Every time I worked on the heart of Pentaho Reporting, the layout system, in the past, I wondered how the heck am I going to ensure that I do not break our customers existing reports – again.
Before we started work on the crosstab mode, we put a tiny layer of safety onto the engine by creating a set of ‘golden sample’ reports. A golden sample is the pre-rendered output of a report. Each time we make a change, our automated tests generate the output again and compare it with the known good output we have stored.
Over the last four long weeks (where I expected only two to spend) I rewrote large parts of the layout system. Crosstabs are a more dynamic structure than banded list-reports. While banded reports only grow downwards to fill an endless stream of pages, crosstabs grow both horizontally and vertically. The crosstab expands to the right for each new value of the column dimensions it finds, and it expands vertically, when the engine prints more row-dimension values.
The newly introduced table-layout system that powers the crosstabbing requires stricter rules for the layout elements to arrange them in a sensible fashion. Ordinarily, we want the resulting layout to be minimal (use as little space as possible, within the constraints set by the designer), stable (produce the same layout every time) and performant (don’t make me wait).
The old layout rules, however, were historically grown. They evolved around bugs, misunderstandings and the desperate need to not break reports already created ages ago. Breaking reports is fun – if fun includes loosing customers or getting angry calls. I value my sleep, so no more breaking reports for me, if I can avoid it.
From now on, Pentaho Reporting contains a brand new compatibility layer. This layer emulates all the old and buggy behavior to get a report output that is as close to the original release as possible. Our main concern with the compatibility is not necessarily to emulate show-stopper bugs, but to avoid those subtle changes where your report elements start slightly shifting around. When that happens, you can end up with either more pages than before, overlapping elements (and thus lost data in Excel and HTML exports) or anything in between.
How does it work?
Since Pentaho Reporting 3.9.0-GA, each report file contains a version marker in the “meta.xml” file contained in each PRPT-file. When we parse a report, we also read that version number and store it as the default compatibility setting. The report-designer preserves this setting over subsequent load/save cycles, so editing an old report in PRD-4.0 does not automatically erase or replace that marker.

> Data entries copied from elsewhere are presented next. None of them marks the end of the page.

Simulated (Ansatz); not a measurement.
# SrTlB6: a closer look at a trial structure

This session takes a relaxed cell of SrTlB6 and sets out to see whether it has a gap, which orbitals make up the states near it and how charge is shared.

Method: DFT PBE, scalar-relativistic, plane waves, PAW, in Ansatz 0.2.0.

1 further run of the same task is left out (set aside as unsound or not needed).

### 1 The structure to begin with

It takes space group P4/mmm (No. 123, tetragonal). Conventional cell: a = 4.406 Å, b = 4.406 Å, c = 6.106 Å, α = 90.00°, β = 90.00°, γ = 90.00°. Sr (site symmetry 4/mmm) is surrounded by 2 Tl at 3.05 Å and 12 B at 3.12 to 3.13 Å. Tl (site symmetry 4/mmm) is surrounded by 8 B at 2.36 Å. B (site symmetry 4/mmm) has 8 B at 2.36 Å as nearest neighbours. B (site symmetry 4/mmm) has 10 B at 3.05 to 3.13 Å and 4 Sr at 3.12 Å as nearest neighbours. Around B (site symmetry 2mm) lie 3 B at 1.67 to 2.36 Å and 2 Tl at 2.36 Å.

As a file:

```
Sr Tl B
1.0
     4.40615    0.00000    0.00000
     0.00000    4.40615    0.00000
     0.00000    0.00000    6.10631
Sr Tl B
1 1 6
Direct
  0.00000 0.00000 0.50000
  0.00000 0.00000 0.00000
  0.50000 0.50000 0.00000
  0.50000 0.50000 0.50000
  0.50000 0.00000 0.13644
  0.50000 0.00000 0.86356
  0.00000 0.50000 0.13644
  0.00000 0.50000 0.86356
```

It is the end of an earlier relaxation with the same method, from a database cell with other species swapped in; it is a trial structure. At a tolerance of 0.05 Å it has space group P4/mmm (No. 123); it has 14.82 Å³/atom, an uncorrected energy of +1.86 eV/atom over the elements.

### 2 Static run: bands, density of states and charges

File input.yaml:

We consider reports without a marker to be old reports that must have been created with PRD-3.8.3 or an even earlier version. Of course, the reporting engine treats any of the ancient xml-formats and the PRD-3.0 “.report” files as ancient and gives them the version number “3.8.3”.
When a report is executed, the report processor checks the compatibility marker. If it is an pre-4.0 marker, we enable our first compatibility mode. The mode changes how elements are produced and how styles are interpreted.
The most important part change is, that a defined ‘min-width’ or ‘min-height’ automatically serves as a definition for a ‘max-width’ and ‘max-height’. There are additional rules, for instance, we ignore layout settings on structural sections, like groups or the group-bodies.
The most important rule, however, is: If you have a legacy report, it cannot contain tables, and thus cannot contain any crosstabs. Tables require a proper interpretation of the layout rules. The old rules tend to contradict each other from time to time, which causes great distress to the table-calculations.A distressed table-layout calculation may commit suicide or may throw away your data, so we better do not allow that to happen.
So before you can start to use newer features in the reporting system, you have to
Migrate your reports
Report migration is the process of rewriting a report’s layout definition to match the new layout rules. During that rewrite, we try to keep the layout as closely as possible to the original. While we are at it, we remove some invalid properties (like layout styles on groups) and migrate the sizing to the updated width/height system (not using the min-max height hack).
You can initiate the migration by entering the migration dialog via “Extra->Migration”. The dialog will list what will happen to your report, and will prompt you to save your report before the migration starts. The migration cannot be undone with the “Edit->Undo” function, so this saved report is your security blanket for the migration.
If you are sure that your report will be fine without the rewrite, you can manually force a report to a different compatibility level via the “compatibility-level” attribute on the master-report object. Be aware that this voids your warranty – your report may run just fine, or it may blow up completely. All bets are open.
Once the migration is done, your report should work as before, but within the corset of the new, and stricter, layout rules.
And to be sure: Let me repeat it – you only need to migrate reports when you want to use new features on them. Your old and already published reports will continue to work just fine without any manual intervention.
Bonus Content: Min/Max and Preferred width and height
Until recently, the layout system was not able to handle the layout constraints for minimum, maximum and preferred sizes correctly. The safe and default option was to rely on the minimum sizes only. The system magically treated all minimum sizes as maximum sizes for most cases, unless the element had a dynamic-height flag set or had an explicit maximum width or height.
With PRD-4.0, the layout system uses better rules with less contradictions. Therefore it is safe now to rely on the preferred size for most cases.
In reports in PRD-4.0 compatibility, a minimum size defines an absolute minimum, and the element will not shink below that size. The maximum size defines the absolute maximum, if defined, then the element will never grow larger than that. The preferred size defines a flexible recommended size. In most cases this is the size your box will use.
But if your element has content that requires more space, it will get it (up to the limit imposed by the maximum size). Each element computes a ‘minimum chunk size’ – think of it as the largest word in text – and uses the maximum of the chunk-size and the defined preferred-width as effective size.
Try our new compatibility mode. See whether it preserves your reports, and if not, please, please, file me a bug-report!